IPAMS said the Utah RMPs were the result of a $35 million, 7-year democratic process “where all voices were heard, including federal, state, tribal, and local governments; special interest groups; and the general public. In the extensive planning process, BLM ensured critical environmental protections for air, water, wildlife, cultural, and other resources were put in place. No new acreage was opened to leasing that was not available before under the Clinton administration, and no lands have fewer environmental protections than before.”

Wyoming action
BLM also announced in September that it would rescind 23 leases on 24,000 acres in the Bridger-Teton National Forest in Wyoming, IPAMS said. The Wyoming Range Legacy Act, which Congress had recently passed, prohibits future leasing in the area but specifically did not affect existing leases except where producers offered to voluntarily relinquish them. IPAMS called this “another arbitrary decision that sows uncertainty among independent operators that the time, effort, and resources they spend conducting geologic studies, nominating leases, and participating in lease sales will yield economic benefit or energy resources.”

The position paper said while obtaining an approved drilling permit on federal land has always been more time-consuming, expensive, and cumbersome than on state land, “the ‘slow-walk’ on permitting seen in [FY] 2009 is another example of DOI inaction that is hampering development of American gas and oil.” Long drilling permit application timeframes also violate specific deadlines established under the 2005 Energy Policy Act, it added.

“Depending on the field office, many permits have been taking over a year to process,” it said. “The slow-down and uncertainty in the leasing process is especially egregious, given the recent 62% increase in the [drilling permit application] fee to $6,500, despite the fact that for every dollar spent by BLM administering the federal gas and oil program, companies return $46 in royalties, rents, and bonuses.”

It noted that EPACT Section 390 directed BLM to use categorical exclusions (CXs0 to expedite energy supplies by avoiding redundant analysis and unnecessary red tape which often accompany the permitting process. “IPAMS is deeply concerned about potential actions from DOI that would eliminate or several limit the use of CXs by requiring review for extraordinary circumstances,” IPAMS said. “There is nothing in the statutory language that even mentions extraordinary circumstances. Rather, the language is straightforward in mandating the use of CXs. For DOI to review CXs for extraordinary circumstances is an overreach of the intent of the law.”

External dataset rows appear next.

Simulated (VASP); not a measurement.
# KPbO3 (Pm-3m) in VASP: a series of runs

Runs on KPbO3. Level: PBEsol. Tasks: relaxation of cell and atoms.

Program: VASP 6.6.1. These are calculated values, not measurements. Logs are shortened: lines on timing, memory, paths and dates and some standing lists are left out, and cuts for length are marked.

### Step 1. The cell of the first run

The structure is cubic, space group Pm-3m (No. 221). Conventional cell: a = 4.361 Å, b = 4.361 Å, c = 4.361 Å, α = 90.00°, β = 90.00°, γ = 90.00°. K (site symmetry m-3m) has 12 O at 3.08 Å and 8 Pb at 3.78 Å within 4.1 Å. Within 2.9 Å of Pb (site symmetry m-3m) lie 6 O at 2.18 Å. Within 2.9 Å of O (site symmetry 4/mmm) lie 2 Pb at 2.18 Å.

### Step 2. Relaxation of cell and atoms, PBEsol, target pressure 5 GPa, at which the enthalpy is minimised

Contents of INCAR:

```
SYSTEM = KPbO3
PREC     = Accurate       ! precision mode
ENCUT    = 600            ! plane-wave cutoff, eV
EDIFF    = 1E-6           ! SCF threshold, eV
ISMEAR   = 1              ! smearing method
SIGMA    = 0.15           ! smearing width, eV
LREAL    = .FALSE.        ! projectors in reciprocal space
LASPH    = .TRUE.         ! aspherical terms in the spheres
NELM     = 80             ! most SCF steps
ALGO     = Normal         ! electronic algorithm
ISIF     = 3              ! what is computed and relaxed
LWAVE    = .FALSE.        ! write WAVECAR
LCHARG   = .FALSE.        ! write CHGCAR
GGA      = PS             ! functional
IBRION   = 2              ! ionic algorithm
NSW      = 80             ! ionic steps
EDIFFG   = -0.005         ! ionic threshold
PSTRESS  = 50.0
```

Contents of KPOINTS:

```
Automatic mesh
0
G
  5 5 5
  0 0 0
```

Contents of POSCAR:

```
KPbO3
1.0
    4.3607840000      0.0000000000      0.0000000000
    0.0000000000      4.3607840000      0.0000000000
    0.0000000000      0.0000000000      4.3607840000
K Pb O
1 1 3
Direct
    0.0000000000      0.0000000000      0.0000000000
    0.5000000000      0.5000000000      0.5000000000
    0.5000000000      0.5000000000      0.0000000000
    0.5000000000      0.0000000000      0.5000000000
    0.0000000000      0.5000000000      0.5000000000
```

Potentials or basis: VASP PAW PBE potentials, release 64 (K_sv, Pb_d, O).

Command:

CXs are one of EPACT’s success stories, and their use in the energy permitting process has resulted in BLM field employees to increase environmental inspections and reduce the drilling permit application backlog, IPAMS said. They also are appropriate under NEPA, it continued, and were significant under the 2009 American Recovery and Reinvestment Act, when 134,000 CXs out of 139,000 NEPA reviews were used to distribute stimulus funds, according to the White House Council on Environmental Quality.